- Redundancy to ensure that the inference pipeline is always available.
- A vector store that contains the nominal vectors that are representative of the nominal data distribution that is specific to the manufacturing machine.
- A mechanism to address the cold-start problem detailed in the cold start section.
- An acceleration device that is capable of running the inference pipeline at a rate of 10fps.
- A mechanism to interface with the analytics subsystem.
Profiling and Benchmarking
Inference and tagging of a product as anomalous or not must be completed at maximum 100ms ensuring a throughput of 10 products per second. The generation of embeddings for the pretrained CNN unsupervised model is for a 224x224 image on the order of 10ms without any optimization (fp32) or batching. The vector store is able to perform nearest neighbors search in approx 10ms-15ms (P99) latency for a 2048-dim vector.
Recommended Hyper-edge Compute Nodes
The compute nodes are selected based on the following criteria:- Hybrid cloud deployment: with a mix of on-prem and cloud nodes.
- Redundancy: to ensure that the inference pipeline is always available.
- Security: to ensure that the inference pipeline is secure.
- Ruggedness: to ensure that the inference pipeline is able to withstand harsh manufacturing environments.

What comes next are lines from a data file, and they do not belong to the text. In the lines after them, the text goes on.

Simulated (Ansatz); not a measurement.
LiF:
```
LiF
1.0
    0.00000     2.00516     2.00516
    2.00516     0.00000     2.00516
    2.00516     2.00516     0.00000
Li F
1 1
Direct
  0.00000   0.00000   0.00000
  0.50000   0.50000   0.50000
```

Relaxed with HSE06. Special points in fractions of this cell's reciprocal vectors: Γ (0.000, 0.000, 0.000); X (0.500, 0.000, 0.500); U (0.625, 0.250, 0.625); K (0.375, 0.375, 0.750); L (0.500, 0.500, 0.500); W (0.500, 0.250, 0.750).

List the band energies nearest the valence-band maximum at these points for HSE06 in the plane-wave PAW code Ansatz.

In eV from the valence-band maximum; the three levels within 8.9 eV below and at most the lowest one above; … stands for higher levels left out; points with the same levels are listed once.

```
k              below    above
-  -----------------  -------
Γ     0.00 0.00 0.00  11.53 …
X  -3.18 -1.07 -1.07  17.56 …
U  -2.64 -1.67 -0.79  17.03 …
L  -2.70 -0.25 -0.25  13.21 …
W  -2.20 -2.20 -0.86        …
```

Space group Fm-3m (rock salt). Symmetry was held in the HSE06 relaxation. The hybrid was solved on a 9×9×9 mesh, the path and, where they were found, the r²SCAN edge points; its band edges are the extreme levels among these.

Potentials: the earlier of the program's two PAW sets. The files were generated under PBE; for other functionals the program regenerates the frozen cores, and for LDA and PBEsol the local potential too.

Inference Pipeline Options
Option 1 - Deepstream SDK
This option uses a well-known framework for real-time computer vision by NVIDIA and assumes an NVIDIA accelerator card with memory sized to handle the embeddings generated by the pretrained CNN model and a small batching factor. The framework is itself based on GStreamer and is capable of handling multiple video streams in parallel, paving the way for amortizing the cost of the accelerators over multiple manufacturing machines. The Deepstream SDK is hosted in a containerized environment and is capable of interfacing with the vector store and the analytics subsystem.